So the exception that is hit is this,

AE0e\ 0\ 1\ false\ true\ true\ true\ 3\ 3\ 3\ 4

Tail (3) minus the true head (3) is zero.


Well it does not occur when the block size is 64, but when it is 4. So it likely has to do with the block bounds and such. Perhaps related to the true offset of the data, how it is calculated that is.


Seems when the data is even, the block skipping is not correct.


This seems off (total - trueaddr). Since total is the number of bytes, it has to be corrected by the head value. So as such it is really (total + head) - (__a + head) or __a + (total - __a).


I should probably use the ticket system more, but I am the only developer so to speak.


So I just threw out my get first reading now and rewrote it, and it works. I suppose trying to fix broken code was problematic.


It seems this system I am on now had the basic assets as regular files and not symlinks, since fossil was not picking them up I just forked. Since get via last and get via first are pretty much the same, I can just have a booolean for it.


Now I just need a slightly modified set for going through the list from the tail end.


Appears I have last working now, except in the case of B. A works however.


It is likely the reason B fails is if the tail is at the edge of a block. So then now B works and A fails now. Using -1 works for A, but fails for B.

for (int i = (tail == 0 ? 0 : -1); i < blskip; i++)

However, it appears they both have a tail of zero and they do.


I would say that then it is this (head + (total - __a)) that is problematic.


Ok this case fails becuase it wants to read from the first address which in this case where the total is aligned. The block size is 4, there are 32 bytes total. So I just did a simple hasPrevious() check for now. A, B, and C pass although D fails with what appears to be an off by one (likely the sliding window code).


Well, the inflate algorithm works properly, although the data which is referred to be a sliding window is not correct. if switching the block size back to 64 works without issue and gives the same result then it is the sliding window code. However when the block size is 64 an exception is thrown. And as a result of the first based code, reading is correct. The last going code ends up causing issues.


Oh wow, the decompression code is much faster although still a bit slow. But it is much improved now as it does not take a forever to do.


I actually gave up on the problem and then suddenly the simplest solution came to me which works. I hope, because the solution was ifed out and at this point I am feeling a bit insane. And it works. So that was simple. So as a result of the ByteDeque refactor the decompression of busybox is much faster now. I would say the decompression algorithm runs at about 8KiB/s, which is far better than 536B/s.

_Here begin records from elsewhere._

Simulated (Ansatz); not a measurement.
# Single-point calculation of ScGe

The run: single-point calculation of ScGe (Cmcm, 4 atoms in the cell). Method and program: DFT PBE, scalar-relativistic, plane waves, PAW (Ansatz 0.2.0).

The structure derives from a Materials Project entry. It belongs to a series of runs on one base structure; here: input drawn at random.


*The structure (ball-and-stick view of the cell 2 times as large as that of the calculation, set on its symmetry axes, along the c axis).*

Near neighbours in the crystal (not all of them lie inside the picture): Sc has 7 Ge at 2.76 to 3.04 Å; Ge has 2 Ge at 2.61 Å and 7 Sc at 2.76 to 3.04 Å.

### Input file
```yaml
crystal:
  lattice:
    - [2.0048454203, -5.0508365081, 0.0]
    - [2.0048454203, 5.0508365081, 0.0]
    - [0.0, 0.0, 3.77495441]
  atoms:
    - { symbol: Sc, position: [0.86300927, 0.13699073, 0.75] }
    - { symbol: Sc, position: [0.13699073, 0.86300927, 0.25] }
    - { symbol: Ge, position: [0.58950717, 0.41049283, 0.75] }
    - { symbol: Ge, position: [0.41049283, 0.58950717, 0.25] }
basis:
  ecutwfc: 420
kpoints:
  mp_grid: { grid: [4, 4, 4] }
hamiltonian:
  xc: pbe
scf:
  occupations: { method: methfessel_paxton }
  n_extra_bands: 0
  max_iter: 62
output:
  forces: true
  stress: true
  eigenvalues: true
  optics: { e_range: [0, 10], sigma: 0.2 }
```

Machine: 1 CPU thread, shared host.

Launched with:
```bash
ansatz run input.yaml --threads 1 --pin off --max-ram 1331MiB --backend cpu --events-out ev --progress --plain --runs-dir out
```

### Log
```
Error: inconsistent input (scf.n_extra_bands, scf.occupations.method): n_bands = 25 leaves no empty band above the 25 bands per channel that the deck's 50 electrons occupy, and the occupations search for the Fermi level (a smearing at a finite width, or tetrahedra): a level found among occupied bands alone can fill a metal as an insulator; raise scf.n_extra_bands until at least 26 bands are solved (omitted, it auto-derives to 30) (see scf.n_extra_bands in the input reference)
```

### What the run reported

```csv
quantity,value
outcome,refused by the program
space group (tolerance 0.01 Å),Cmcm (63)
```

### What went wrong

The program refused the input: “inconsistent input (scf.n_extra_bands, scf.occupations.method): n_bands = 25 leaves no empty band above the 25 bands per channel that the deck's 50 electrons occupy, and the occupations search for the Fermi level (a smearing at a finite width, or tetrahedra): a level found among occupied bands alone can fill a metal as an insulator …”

Now what I have is two classes: BufferAreaInputStream and SizeLimitedInputStream.


Let me see... The former is never used and the latter is only used once, so the former goes away.


Ok so, SizeLimitedInputStream bulk operation now makes reading the busybox binary faster. I would say perhaps it is going at 12KiB/s. Method overhead definitely cuts down on speed, bulk is always better.


DataPipeInputStream only does single reads at a time also, so I should increase the speed of that by supporting such things. Since it is synchronized the single byte operation can turn into the bulk one.


Well I found a __l < __o, which is not good.


Adding bulk read for DataPipeInputStream has definitely increased the speed of it.


So the code is a bit faster, but to decompress 1,899,912 bytes it takes about 2 minutes, so that would be around 15KiB/s. The inflation tests take 3 seconds to complete. In comparison, the code from July 1st takes 3 seconds also. But running it again, the new code's lowest time is 1.9 seconds or 2 seconds. While the old code is 1.3 seconds.


Technically I do not need a drain buffer, I can just use the array that was passed in with its limit and such, although that would be a bit risky and vulnerable to timing attacks.


So the next points for refactoring would be the ZIP file reading code. I could also refactor and speed up the inflater also. If I remove the need of using BitCompactor and BitInputStream when handling input data. Or at least increasing the speed of BitInputStream then things may be a bit better.


Also readBitsInt just calls readBitsLong and masks, this would add a slight casting value penalty and method call. The long version can just call the int version and OR the values as required.


Making BitCompactor not thread safe might improve some speed. It could also be associated with an output stream or a DataPipe instead of having a callback.


Optimizing BitCompactor gets me now 1.008s which is better than before. Not much of an improvement but it is getting there.


Running the code on HotSpot's VM, it decides to optimize the inflation code just before it finishes. After it does that, inflation goes by quickly. However the code is still far too slow to be practical. I should make more classes not thread safe, in general the classes are used in a single thread at a time generally.


Thinking about it, the data pipes and related classes should not be thread safe. They are generally intended to be very fast and versatile. External locking can always be performed when they are used.


InflateDataPipe can use some precalculated shift improvements also.